Seismologists in our are are taking a close look at a series of quakes in Mexico over the last month and finding clues about what could happen here.
On Monday morning, the Mexican State of Oaxaca suffered a magnitude 5.9 earthquake, the second aftershock following a large magnitude 7.2 earthquake on Friday. The other aftershock was a 5.8 on Saturday.
Yet, there is a bigger story beyond this immediate swarm. Friday’s 7.2 follows two other large earthquakes inside of six months. The most devastating, a smaller magnitude 7.1 much closer to Mexico City on September 17. That quake claimed 370 lives and injured upward of 6,000.
Then there was a huge magnitude 8.2 on September 7 located offshore in the Pacific Ocean, which is blamed for killing 98 and injuring hundreds more in a more rural part of the country.
The quakes are believed to be on a slab of rock making up the ocean floor, which for millions of years has been forced under the North American continent. Scientists call that process “subduction” when the plates are forced past each other as the ocean floor expands, and the result is very large earthquakes, often around magnitude nine are the result. This same subduction scenario is also at work in the Pacific Northwest and in Japan, which saw a massive quake and tsunami in 2011.
In the case of the three recent Mexican events, it’s believed the quakes are the result, not of subduction, but of that ocean plate cracking, not unlike the 6.8 Nisqually earthquake near Olympia, Washington on February 28, 2001, which caused an estimated $2 billion in damage, but no direct deaths.
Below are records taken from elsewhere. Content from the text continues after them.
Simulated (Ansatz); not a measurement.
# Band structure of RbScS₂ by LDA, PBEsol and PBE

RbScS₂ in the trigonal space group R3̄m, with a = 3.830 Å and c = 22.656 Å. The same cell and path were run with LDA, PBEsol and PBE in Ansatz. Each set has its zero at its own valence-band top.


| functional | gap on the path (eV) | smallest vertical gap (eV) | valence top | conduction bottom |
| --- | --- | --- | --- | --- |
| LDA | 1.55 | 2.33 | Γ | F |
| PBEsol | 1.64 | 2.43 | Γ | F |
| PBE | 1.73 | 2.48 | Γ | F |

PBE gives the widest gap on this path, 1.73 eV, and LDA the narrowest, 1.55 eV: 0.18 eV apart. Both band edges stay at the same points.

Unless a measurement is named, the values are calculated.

Bill Steele, of the Pacific Northwest Seismic Network at the University of Washington suggests the Friday’s 7.1 could be an aftershock of the 8.2 on September 7th, as stress is relieved through an earthquake in one area, can increase stresses on another. He and other scientists have long cautioned that Mexico is too far away from Washington to add to any stresses here.
Mexico is considered more seismically active than the Pacific Northwest, and that the ocean slab is at a more shallow angle than the Juan De Fuca ocean plate that lays under much of Western Washington.
But the scenario of back to back large earthquakes is not out of the question in Washington State, and scientists continue to study and theorize about how a major quake on the Cascadia Subduction Zone, the Seattle Fault, or other northwest fault could potentially bring a series of large earthquakes here.